All over the country, the soon-to-be ministers are under starter's orders. Ready to head out into the world to serve God, their congregations and their supervisors/superintendents/incumbents according to denomination.
But who are these new ministers? Do you know what sort of people they are? Can they, in short, be stereotyped?
Of course they can.
Charisma Kate: Charisma Kate will be dropped into a Charismatic church in a medium-sized town for her probation / curacy / trainee minister appointment. She will be great. In three years time she'll be in a cold Church at 8am, sharing bread and wine with two other people and wondering what on earth happened there. The Spirit will still be there. But she'll wonder sometimes.
Chronic Introvert: In many ways, on wonders how Chronic Introvert ever got through the selection and training process. How could anybody interview somebody who, at any point, was more likely to be looking out the window and wondering what it was like on the inside of a raindrop? How could they engage in group work when they just wanted to be outside looking like a leaf? Well, here they are now, ready to go. And the only question is this: will Chronic Introvert be found constantly dripping round the graveyard wondering what being dead feels like? Or will they take up a cricket bat, express their inner warrior, and beat the congregation into submission? The hot money's on the cricket bat.

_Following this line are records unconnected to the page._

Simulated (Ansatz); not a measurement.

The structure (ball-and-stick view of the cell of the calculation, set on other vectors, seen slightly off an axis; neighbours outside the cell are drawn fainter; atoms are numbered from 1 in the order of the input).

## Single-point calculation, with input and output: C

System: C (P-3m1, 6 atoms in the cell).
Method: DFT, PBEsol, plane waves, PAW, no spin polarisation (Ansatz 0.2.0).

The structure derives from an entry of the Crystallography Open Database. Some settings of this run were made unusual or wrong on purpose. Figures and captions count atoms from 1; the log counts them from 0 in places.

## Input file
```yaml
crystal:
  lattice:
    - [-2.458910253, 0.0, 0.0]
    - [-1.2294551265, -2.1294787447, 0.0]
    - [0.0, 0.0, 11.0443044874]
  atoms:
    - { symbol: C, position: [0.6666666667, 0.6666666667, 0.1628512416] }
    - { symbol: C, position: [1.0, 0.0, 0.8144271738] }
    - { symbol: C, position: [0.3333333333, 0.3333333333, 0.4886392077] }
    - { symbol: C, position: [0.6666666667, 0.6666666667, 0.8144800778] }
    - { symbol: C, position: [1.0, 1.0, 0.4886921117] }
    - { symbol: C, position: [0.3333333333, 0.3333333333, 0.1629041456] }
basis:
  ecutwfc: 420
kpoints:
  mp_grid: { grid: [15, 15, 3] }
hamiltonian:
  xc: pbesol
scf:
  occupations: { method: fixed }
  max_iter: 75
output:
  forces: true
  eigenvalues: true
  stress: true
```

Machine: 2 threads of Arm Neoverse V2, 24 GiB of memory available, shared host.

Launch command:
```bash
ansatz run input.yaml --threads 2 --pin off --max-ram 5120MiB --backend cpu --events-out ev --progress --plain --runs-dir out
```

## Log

Doing Their Best: Having followed a rather unexpected call through three years of discernment and another three of training, Doing Their Best is relieved to discover that it will be another three years before they are allowed to run a church all on their own. They will go out to a first church training placement, keen on doing their best. They will then go out to their own place, and keep on doing their best. Most clergy trainees, and clergy, are Doing Their Best.
Earnest Earnest: Earnest is very earnest. He is earnest about his calling, earnest about his work, earnest about the future. Earnest is going to hold a church together very successfully for quite a while without anything much that is spectacular happening. People like Earnest.
Formerly Working Class Bloke: Holds his former working class status and dropped aitches like war medals. Despite the Oxbridge degree and job in the city. Will be baffled to discover that the "poor" to whom he plans to bring the Good News aren't as working class as he thought, and drive into the parish from the middle-class parts of town where he himself now lives. Will soon become frustrated that the real working class don't seem to be so interested in church, outside of baptisms.
God is in Everything: Hazelnuts, veganism, voile, tea lights, bodhrans, Tibetan bells, liturgical dance, Coldplay, Teilhard de Chardin. All things nobody wants to know about in St Bogwald's. Mithering in the Mould. Good luck, God in Everything,
Keen Dean: Has been up every day for 2-3 years at 7am for "prayers for the community". Up for late-night-worship. Doing extra modules. Reading the Early Fathers in the original Greek. Looking forward to serving in a church where he can lead other people who have his interests and enthusiasm.....
Liturgist: Convinced that all the Church needs, if it is going to grow and bring the Good News to the nation, is to do Mass better. May have a point, you might think.
Moses; Nearly always a bloke. With a big long beard. Like a more-intelligent Jeremy Corbyn. Confident in his demeanour, his learning, his wisdom and, above all, his beard, Moses is looking forward to inspiring his congregation with quiet words and an unshakeable belief in his own rightness.
Person Who Knows Everything: Despite knowing everything, the Person Who Knows Everything has not had this fact acknowledged by those around them. However, with a dog collar around the neck, the Person Who Knows Everything will now be in the perfect position to explain to anything up to eight people at one time that they know everything.
Pioneer Minister in Training: About to be launched into a Christendom paradigm with the aim of doing radical things. Probably about to discover how good Christendom is at colonising an new work of the Church by ensuring that things are done "properly". Pray for them. Some may sneak through the gaps to be successful. The Church needs that.
Squire in a Spire: Already being a member of the County Set, the Squire in a Spire will now be well on the way to shoring up their position as Lord of the Manor with the additional responsibilities of Self-Supporting Minister. Once all the levers of power have been seized, the village will be in thrall to the Big House in a manner not known since before the Black Death.
University of the Third Age Person: Having seen the whole process of discernment and training as basically a mid-life theology qualification, U3AP is shocked to discover that they will be responsible for other people's spiritual care shortly. They walk out of the college "final hugs and tears" service, and immediately start researching the best institution for their MA.
Woman with Spiky Gray Hair: Armed with buckets of enthusiasm and limitless energy, the Woman with Spiky Gray Hair is all set to turn some congregation's life upside down. And if she doesn't, the 27 grandchildren almost certainly will.
Worship Leader: Plays the Strat at the final farewell leaving do. Knows that three years in a traditional church is going to be hard work. Wonders if this is what is meant by "taking up one's cross".